VOLUNTEERS-GROOVY GARDENING TEAM

What would we do without them. Betty, Flo and Joyce have been coming for three years now rescuing the History of the Land Garden from weed chaos. Once a week on Thursdays they come, in the cooler months, to tend and mend the garden. And plant things. They love the garden and bring their friends. It is very satisfying when they come to a night event, like the anniversary, to share a martini and enjoy the crowd enjoying the garden.

Meanwhile Debra Harding and Clare Hart were tending their special garden at the Women's Shelter.

GROOVY GARDENING TEAM

The first meeting of the Groovy Gardening Team was marked by a seminar on Western region native grasslands. Over forty young (and not quite so young) people attended to hear talks given by members of the Keilor Plains Group (Society For Growing Australian Native Plants), The Western Indigenous Species Protection Association, Victoria University and of course the Living Museum.

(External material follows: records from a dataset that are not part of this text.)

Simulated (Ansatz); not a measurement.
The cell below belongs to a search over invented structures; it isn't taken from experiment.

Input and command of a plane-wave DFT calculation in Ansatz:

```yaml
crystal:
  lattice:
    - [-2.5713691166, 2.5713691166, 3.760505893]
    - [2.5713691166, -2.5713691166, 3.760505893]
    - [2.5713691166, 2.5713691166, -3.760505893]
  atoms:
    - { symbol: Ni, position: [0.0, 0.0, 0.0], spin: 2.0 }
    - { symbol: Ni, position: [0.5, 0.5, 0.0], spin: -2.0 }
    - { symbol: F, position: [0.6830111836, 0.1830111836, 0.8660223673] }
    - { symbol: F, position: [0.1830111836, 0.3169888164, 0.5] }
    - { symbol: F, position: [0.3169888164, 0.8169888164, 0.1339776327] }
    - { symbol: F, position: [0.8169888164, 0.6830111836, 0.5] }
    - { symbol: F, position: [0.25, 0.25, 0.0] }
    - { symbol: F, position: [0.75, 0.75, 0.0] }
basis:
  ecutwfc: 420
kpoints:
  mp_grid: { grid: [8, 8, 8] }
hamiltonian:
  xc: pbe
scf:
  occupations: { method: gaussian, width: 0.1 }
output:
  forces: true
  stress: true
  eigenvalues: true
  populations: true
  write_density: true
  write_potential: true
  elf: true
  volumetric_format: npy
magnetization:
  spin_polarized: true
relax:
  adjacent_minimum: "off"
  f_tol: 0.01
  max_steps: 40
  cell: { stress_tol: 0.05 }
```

Subjects included: 'Identifying native grasses', 'Weeds and weeding', 'Sites of significance' and 'Threats to the grasslands'. A barbecue lunch was provided, both vegetarian and kangaroo (cooked separately), and refreshments were taken in the History of the Land Gardens. Enough enthusiasm was generated for a hands-on practical exercise in plant identification, weeding the transitional grasslands section of the History of the Land Gardens. This grassland is similar to ones on the escarpments of Keilor and Tullamarine, wallaby grass with some kangaroo grass, silky blue grass predominating.

As our grassland has been planted, the seminar then turned to considering regeneration opportunities in Melbourne's west. High on our list were places like Jack's Magazine grassy wetlands, the Afton Street military land in West Essendon, the threatened (by development) Baldwin Avenue grasslands in Keilor and everyone's home backyards.

Several 'Groovy Gardeners' collected seed from the Museum garden and have begun a seed bank - they bring up plants in their own garden but bring back a proportion of them for replanting in Pipemakers Park. Since the seminar, several attendees have continued their interest, visiting grassland sites and reporting 'new' sites back to us. The Museum library has proved invaluable in their studies.

The seminar wound up late in the night. Gardeners and guests sat around a fire as a guitar and cello improvised wind songs, evoking swaying stalks, on a hill, in a valley, beside a river called Maribyrnong.